Reviewed by M. Roberts
In a world increasingly cynical about love and where form seems to dominate function, Ada Limón argues for sincerity. She conceives a man in a gray suit and makes him her hero, navigating his battle against artificiality in life and love (and even hardware). In her storybook in poetry This Big Fake World, Limón weaves a hopeful narrative about finding purpose in a dysfunctional world, begging the question: why not write a story?
Broken into three sections and sandwiched between a prologue and epilogue, This Big Fake World bears a clear narrative arc, requiring an investment (even on re-reading) similar to that of a short story. Limón’s prologue prepares readers to meet her characters, and reveals her hand from the beginning:
and let these small people rise up
and recover, let the man in the gray suit
be our hero for once, the woman
at the hardware store, the drunk,
and make each one of them remind us
that we have all come out of basic need,
some gnawing thing, some hunger.
Keep in mind, though, that the woman at the hardware store is not a drunk. Rather the drunk is a separate character (Lewis, who in an injection of absurdity into Limón’s work, mainly appears through letters to Ronald Reagan). Limón prepares us for a story of love and angst, where the domestic-heroic man in the gray suit’s failing marriage keeps him at arm’s length from his attraction to the equally damaged hardware store lady.
The three parts of the story follow typical narrative pattern: our characters are introduced, their crisis revealed, their solutions found. To do this, Limón invokes a familiar tone, inviting readers into her community of observers. The man in the gray suit is “our hero,” and thus the story becomes universal. The drama is familiar, Limón’s insights not singular. This works both for and against Limón. Her story is ultimately accessible, her call for meaning answerable, but at the same time the poetry itself in This Big Fake World risks being overshadowed by its own sense of allegory.

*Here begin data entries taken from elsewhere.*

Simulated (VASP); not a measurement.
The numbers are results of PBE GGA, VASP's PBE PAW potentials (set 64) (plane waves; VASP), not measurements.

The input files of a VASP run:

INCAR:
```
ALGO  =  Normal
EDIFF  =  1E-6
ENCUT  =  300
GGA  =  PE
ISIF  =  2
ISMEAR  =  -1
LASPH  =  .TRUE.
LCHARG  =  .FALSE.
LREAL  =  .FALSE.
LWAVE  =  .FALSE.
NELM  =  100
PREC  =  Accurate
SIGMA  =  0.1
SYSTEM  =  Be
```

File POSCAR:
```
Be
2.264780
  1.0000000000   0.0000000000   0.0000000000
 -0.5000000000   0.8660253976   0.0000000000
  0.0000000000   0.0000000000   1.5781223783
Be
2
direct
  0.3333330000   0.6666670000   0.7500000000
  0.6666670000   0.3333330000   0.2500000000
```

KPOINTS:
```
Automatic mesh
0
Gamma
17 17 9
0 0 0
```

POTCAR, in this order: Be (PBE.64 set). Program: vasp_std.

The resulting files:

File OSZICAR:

Limón does an excellent job weaving the theme of appearance and reality, questioning notions of form and function. For the man in the gray suit, it seems a matter of control. Nails become a recurring image in Limón’s book, as our hero uses his purchase of nails as an opportunity to get close to the hardware store lady. In “Between Her and Her Friends He Was Known as Mr. Hammer,” the man in the gray suit pretends to do work on his roof while watching her:
He wondered why he needed
to pretend to hammer,
and not just hammer.
One made him feel dirtier than the other,
the hammer noiselessly
avoiding the nail.
At the beginning of the third part, where the hero’s marriage unravels to his benefit, Limón reveals his growing inner-tension:
Our leading man is worried about the number of nails he keeps
buying from the lady at the hardware store. His garage is full of
every kind of nail you can imagine, and he with nothing to fix, but
maybe himself. He starts a note to his wife that he later crumples.
It starts, “Being I have so many nails, I wish to be useful to
someone.”
Here Limón tries to show us what it means to find function in a world composed of facades.
The strength of Limón’s voice is its familiarity. She is casual in her diction, which at its best enables her reader access to powerfully simple images. Her most beautiful moments come from brief observations that keep the mind’s eye moving and allow the story to progress without becoming predictable. For instance, as the hero and Lewis sit at the bar discussing his wife’s leaving, Limón takes us to the streetscape with deceptively simple but captivating beauty:
Our hero watches a small yellow dog
outside, its leash wrapped too tightly
around the No Something sign.
It begins to snow as a banjo plays
from the radio and the dog looks up
awfully surprised at his luck.
Simple moments like these capture the best of Limón’s conversational style, creating an artful image with rhythmic texture distinctive from her more expository moments.
This Big Fake World wraps up nicely, giving it a storybook feel that jaded adults might find soothing. There is a light at the end of the tunnel, Limón tells us in an epilogue that seems a little heavy-handed:
The object is to not simply exist in this world
of radio clocks and moon pies, where holidays
and lunch breaks bring the only relief from
the machine that is our mind humming inside . . .
She begins, then calling for all of us to “make a fire out of / everyday things . . .” Limón wants us to revel in this world, in its seeming junk and clutter. In the end, she says, “Somewhere along the banks of this liquid world / let all of us hold close to the lost and the unclear, / and, in our own odd little way, find some refuge here.” This is good enough, but what of the reader? With the hero finally approaching the hardware store lady and his friend finally safe at rehab, things seem nicely wrapped up, leaving us to wonder where the lost and the unclear might actually be found in This Big Fake World. For its moments of beauty and universal insights, Limón’s book still seems driven by its overarching narrative message rather than the poetry itself.